View from Les Remparts at La Chèvre d'Or, Èze, France
    France

    French Riviera Road Trip: Where to Eat at Every Stop

    Last Updated: May 2026

    If you love a road trip, the French Riviera is one of the best places in Europe to do one. It's also one of the first places in Europe that my husband, Mehmet, and I explored by car. We loved it so much that we kept coming back, and eventually moved here.

    The best part of any trip, in my opinion, is what you eat along the way. And while the Riviera has plenty of famous dishes, I doubt you'll return from your trip telling your friends about the Niçoise salad you ate.

    This guide covers eight stops between Menton and Saint-Tropez, from the Italian border all the way west along the coast. It's built around the meals you'll actually remember, the chefs working with local ingredients, the views that you'll need to take 100 photos of, and a few simple things done so well they stay with you long after the trip is over.

    Menton: Start with a Lemon Tart

    Let's start on the edge of France, in Menton, right along the Italian border. Walking around, you might not be entirely sure which country you're in. You'll hear both French and Italian being spoken, see colorful facades that look straight out of Cinque Terre, and find just as many pasta restaurants as French cafés.

    Menton is famous for its lemons. Not ordinary supermarket lemons, but large, thick-skinned, intensely aromatic ones more commonly associated with the Amalfi Coast. You'll find lemon everything here: lemon pasta, lemon gelato, fresh lemonade.

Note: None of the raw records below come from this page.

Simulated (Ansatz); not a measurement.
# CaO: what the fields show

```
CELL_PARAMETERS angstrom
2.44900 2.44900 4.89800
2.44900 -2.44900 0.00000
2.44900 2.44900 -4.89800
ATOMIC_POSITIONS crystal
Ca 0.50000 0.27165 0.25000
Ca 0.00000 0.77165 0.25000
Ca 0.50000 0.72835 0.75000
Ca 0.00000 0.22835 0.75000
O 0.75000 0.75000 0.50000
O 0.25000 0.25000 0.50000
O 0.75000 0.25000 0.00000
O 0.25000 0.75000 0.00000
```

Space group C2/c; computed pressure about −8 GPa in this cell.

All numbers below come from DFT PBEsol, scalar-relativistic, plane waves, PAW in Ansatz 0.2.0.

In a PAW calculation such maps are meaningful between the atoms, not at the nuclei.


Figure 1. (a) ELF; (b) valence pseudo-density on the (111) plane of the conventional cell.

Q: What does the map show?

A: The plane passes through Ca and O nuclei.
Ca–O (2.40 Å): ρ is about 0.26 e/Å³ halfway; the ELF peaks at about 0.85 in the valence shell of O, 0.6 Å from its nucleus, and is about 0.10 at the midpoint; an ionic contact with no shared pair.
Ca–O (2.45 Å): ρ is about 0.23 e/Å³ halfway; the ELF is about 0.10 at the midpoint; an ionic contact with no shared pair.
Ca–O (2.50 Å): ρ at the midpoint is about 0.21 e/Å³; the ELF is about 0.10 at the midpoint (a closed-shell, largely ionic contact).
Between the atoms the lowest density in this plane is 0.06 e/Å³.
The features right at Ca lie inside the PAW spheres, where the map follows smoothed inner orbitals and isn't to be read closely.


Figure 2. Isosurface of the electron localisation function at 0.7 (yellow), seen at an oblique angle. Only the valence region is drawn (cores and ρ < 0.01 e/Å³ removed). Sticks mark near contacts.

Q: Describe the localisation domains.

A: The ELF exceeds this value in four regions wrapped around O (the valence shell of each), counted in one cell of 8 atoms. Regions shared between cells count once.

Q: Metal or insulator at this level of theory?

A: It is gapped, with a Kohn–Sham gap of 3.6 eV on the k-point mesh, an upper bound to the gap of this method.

    But the one thing I keep coming back for is the lemon tart from Mitron Bakery. It's perfectly balanced, smooth, not too sweet, not too tart, and poured over a buttery shortcrust pastry. Sitting at one of their little sidewalk tables in the morning sun is one of those moments that sets the tone for the whole trip.

    Lemon tart from Mitron Bakery, Menton

    Practical note: Menton is best visited in the morning before the day-trippers arrive.

    Monaco: Worth Seeing, but Not Where I'd Splurge on a Meal

    The next logical stop is Monaco, and if you've never been, it's worth a visit. The casino, the yachts, the sheer scale of the luxury, there's nothing quite like it.

    But if you're deciding where to spend money on food, Monaco isn't where I'd do it. The dining scene skews toward international luxury rather than anything distinctly local, and you'll spend a lot for something you could find elsewhere.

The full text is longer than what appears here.